The Tailwheel Town PA12 at the grass strip at the Madras Airport (Photo by Phil Comingore)

Well, sure, and, in case you haven’t figured it out yet, I’ll let you in on my thinking.  How many times do you think you’ve heard me claim that a good pilot has to be able to perform a particular maneuver several different ways?  Plenty.  You see, especially when taking a checkride, we often have to fly the airplane the Acme way.  Most examiners will be required to test us according to the Acme way because that is how the FAA thinks airplanes should be flown.  It might be easy to fall back on how we teach… fly a tiny, low pattern, bank steeply, make a short approach.  But to be a good pilot, we have to be able to do it their way.  That means a huge pattern, long final and stabilized approach.  Heck, that should be easy!  But sometimes it’s not.  

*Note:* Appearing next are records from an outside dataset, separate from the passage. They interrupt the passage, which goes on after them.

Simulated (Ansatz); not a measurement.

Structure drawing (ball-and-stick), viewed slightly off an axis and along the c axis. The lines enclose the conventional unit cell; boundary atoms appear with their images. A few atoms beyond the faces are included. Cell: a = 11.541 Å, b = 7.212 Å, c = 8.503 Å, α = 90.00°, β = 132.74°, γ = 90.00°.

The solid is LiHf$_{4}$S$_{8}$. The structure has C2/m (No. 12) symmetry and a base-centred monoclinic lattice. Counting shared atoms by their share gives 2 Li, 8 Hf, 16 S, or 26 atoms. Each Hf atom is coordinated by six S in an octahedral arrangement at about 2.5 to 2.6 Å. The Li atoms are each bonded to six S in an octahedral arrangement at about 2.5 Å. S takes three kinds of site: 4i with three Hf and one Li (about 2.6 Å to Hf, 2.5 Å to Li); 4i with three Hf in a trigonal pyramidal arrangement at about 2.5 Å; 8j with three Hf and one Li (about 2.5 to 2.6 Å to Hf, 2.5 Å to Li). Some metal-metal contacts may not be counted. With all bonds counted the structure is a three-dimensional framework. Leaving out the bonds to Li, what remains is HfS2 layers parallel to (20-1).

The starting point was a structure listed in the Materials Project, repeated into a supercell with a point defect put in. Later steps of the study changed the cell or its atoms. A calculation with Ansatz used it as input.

I remember once I was inbound to a controlled airport and there was a guy in front of me.  I recognized that we were close, but it wasn’t really a big deal to me.  It was to the controller.  Controllers aren’t allowed to tell you to slow down, because they are rightly concerned lest you go hurtling out of control, stall and spin in to your death (What?  You didn’t know that a stall is almost always followed by a spin?  Welcome to Acme!).  I was planning to slow down in order to keep the controller happy, but he beat me to it.  “execute a 360 on final,” he cleared.  I was a bit mad and I guess I decided that “I’d show him!:  So I rogered his clearance and did about an 80 degree bank and had my three-sixty done in a half a heartbeat.  I rolled out, smugly; “That wasn’t what I had in mind,” he muttered over the radio.  I don’t remember how the rest of the approach went, but I do remember that he was a pretty good sport about it.

Angela swoops in to Sisters in the Tailwheel Town PA12.

“Playing well with others” isn’t something that we have to do only when at a tower-controlled airport.  There are plenty of times when our normal operations will only serve to terrify most other pilots.  In those cases, we simply need to fly like everyone else flies and do it well.  And that means that sometimes we have to fly like Acme… or just go somewhere else!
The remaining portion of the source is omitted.